The malicious packets are "generally" from automated scanning malware — not too dissimilar to a burglar with a key trying on each door in a neighborhood to break into someone's home. Eventually, statistically, the thief will break in.

"The visualization took is a look at what we call the darknet — where the information comes from our unnamed, unadvertised 'honeypot' servers," he said. "We count any hit or look at our servers as 'malicious traffic'."

"Anyone looking for those servers would be considered a malicious attack," he added.

Akamai also confirmed that it's not unusual to see large fluctuations above or below the normal amount — such as Monday — when the real-time monitor's meter was registering almost 800 attacks per hour.

While many consider the Akamai monitor to be DDoS traffic, the tool in fact registers "malicious" traffic, which boiled down is an attempt to connect to one of Akamai's hidden set of Internet-connected servers.

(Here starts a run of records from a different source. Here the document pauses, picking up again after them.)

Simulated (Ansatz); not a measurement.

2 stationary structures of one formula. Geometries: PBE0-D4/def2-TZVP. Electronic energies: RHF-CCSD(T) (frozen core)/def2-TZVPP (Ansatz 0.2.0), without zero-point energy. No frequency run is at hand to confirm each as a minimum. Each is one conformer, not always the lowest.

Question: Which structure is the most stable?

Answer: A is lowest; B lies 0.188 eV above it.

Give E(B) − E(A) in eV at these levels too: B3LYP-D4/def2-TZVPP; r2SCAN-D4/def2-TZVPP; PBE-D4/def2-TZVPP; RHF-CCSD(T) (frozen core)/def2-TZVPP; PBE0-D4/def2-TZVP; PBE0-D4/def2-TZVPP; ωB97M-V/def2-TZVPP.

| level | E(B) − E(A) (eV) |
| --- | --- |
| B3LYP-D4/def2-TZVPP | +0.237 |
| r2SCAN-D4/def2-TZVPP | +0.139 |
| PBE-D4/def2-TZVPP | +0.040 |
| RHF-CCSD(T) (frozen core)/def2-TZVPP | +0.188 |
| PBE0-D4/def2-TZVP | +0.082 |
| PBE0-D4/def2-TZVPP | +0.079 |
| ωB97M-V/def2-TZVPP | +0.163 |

In speaking to the company's security contacts, he suggested it could be that someone is testing out a new scanning tool, or simply looking for vulnerable servers. "While you may see a large percentage spike in traffic, it's actually a small sample set than the overall platform."

Bluntly putting it: "The Internet is not collapsing around itself," Morton said.

Well that settles it. Back to sharing kitten pictures and animated GIFs, then.